Spectral-Hole-Burning and Laser-Frequency Stabilization

Posted 12 February, 2015

The stability of optical atomic clocks is limited by thermomechanical noise in laser-local-oscillators (LLOs). Spectral hole burning using Eu3+:Y2SiO5 has recently been identified as a means of improving LLO performance through laser frequency stabilization. A stumbling block has been the strong temperature dependence of the spectral hole frequency, which varies as temperature to the fourth power (i.e. Df ~ T4). In a recent report [1], the spectral hole burning crystal was immersed in helium gas at modest gauge pressure (270 Pa). The shift in frequency with temperature is positive, while the shift in frequency with pressure is negative. Thus, by enclosing the sample in a pressurized chamber, a temperature increase leads to a pressure increase, which can compensate the temperature-induced change in frequency. This clever self-compensating method significantly improves the frequency stabilization. Fig. 1 illustrates the frequency shift at numerous temperature setpoints (panel a) while panel b illustrates the frequency shift for two crystals. Without the compensation afforded by this modest pressure of 270 Pa, a 0.1 k change in temperature would result in a frequency shift of 1500 Hz. Thus, Fig. 1(b) shows that this method results in a 95% reduction in temperature-induced changes in frequency. These experiments benefited from the low-vibration environment and excellent temperature stability (see Fig. 1(c)) afforded by the Montana Instruments Cryostation.

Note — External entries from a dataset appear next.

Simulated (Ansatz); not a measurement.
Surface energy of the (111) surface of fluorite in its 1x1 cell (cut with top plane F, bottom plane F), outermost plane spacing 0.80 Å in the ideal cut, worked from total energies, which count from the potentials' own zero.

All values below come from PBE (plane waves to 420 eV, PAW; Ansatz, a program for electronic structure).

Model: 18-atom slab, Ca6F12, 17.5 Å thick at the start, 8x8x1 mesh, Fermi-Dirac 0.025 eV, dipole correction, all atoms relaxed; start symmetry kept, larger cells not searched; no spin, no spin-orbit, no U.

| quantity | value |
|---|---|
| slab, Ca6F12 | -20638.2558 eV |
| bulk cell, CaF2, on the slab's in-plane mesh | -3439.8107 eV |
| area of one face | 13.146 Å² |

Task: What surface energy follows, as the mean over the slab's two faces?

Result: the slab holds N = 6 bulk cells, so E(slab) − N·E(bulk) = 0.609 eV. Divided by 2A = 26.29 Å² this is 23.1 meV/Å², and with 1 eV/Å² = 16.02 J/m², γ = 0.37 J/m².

Fig. 1. (a) Temperature set point (right abscissa and solid line) and frequency shift (left abscissa and data points) for two crystals versus time in 270 Pa of helium gas. (b) Frequency shifts for two crystals, note the quadratic temperature dependence. (c) Temperature stability of the sample chamber versus time.

Fig. 1. (a) Temperature set point (right abscissa and solid line) and frequency shift (left abscissa and data points) for two crystals versus time in 270 Pa of helium gas. (b) Frequency shifts for two crystals, note the quadratic temperature dependence. (c) Temperature stability of the sample chamber versus time.

References

[1] M. J. Thorpe, D. R. Leibrandt, and T. Rosenband, New Journal of Physics 15 (2013) 033006.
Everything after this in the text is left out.